Only locals buying into Brazil’s big rally
Local investors’ enthusiasm for President-elect Jair Bolsonaro has done nothing for foreigners, who continue to pull money from Brazilian stocks.
Foreign investors have pulled 6.5 billion reais (US$1.7 billion) out of domestic shares this year through Nov. 5, on pace for the worst year in data going back to 2010, according to data from exchange operator B3. Locals are piling in, fuelling a 17 per cent rally that has pushed the benchmark index to record levels.
Investors clearly favoured Bolsonaro, who picked a well-respected economic adviser who advocates for a smaller state and wide-ranging privatizations, over his left-wing opponent Fernando Haddad.
But even after the conservative’s election last month, foreign players are concerned about the new administration’s ability and willingness to pass controversial economic measures such as the pension system overhaul seen as key to stop the deterioration of government accounts. Bolsonaro’s own back and forth on the reform, sometimes contradicting proposals from his own team, has added to the confusion.

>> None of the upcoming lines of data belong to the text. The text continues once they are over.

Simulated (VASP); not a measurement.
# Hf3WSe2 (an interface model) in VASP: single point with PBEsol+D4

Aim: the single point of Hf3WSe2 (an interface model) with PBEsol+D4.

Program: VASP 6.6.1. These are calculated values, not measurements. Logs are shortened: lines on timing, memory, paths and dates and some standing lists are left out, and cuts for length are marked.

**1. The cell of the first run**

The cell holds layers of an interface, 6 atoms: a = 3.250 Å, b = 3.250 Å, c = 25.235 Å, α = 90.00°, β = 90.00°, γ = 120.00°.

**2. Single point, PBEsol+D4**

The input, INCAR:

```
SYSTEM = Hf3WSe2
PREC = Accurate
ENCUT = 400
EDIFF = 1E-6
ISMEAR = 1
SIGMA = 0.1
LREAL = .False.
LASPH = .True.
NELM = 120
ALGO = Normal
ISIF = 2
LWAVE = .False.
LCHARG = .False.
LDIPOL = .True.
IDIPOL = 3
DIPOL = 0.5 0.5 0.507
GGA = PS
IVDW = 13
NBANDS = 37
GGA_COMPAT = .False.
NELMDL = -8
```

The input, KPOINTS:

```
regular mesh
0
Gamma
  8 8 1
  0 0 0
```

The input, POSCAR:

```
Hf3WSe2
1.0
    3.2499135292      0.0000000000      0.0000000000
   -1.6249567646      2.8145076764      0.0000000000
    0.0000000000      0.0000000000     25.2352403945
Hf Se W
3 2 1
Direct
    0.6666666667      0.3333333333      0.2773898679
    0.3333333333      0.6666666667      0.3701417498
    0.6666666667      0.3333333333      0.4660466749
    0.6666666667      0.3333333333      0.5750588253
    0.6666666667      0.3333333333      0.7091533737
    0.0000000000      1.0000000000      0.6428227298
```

“Investors are definitely waiting for more information on the pension reform: when, how, how much,” said Jan Dehn, a portfolio manager at Ashmore Group Plc. The pension overhaul is the most important by far, according to him, and a “failure to do this within the first six months of 2019 would be a problem.”
Much of Bolsonaro’s success hinges on his relationship with Brazil’s notoriously fragmented Congress. The former army captain will have to muster support to approve his reform agenda, which also includes granting the central bank formal independence. The lower house alone has 513 members of which only 52 hail from his PSL party. The opposition Workers’ Party is the largest in the lower house.
Constitutional amendments — the format chosen by President Michel Temer for his proposed pension reform — need to be approved by three-fifths of lawmakers in two rounds of voting in both houses of Congress to pass.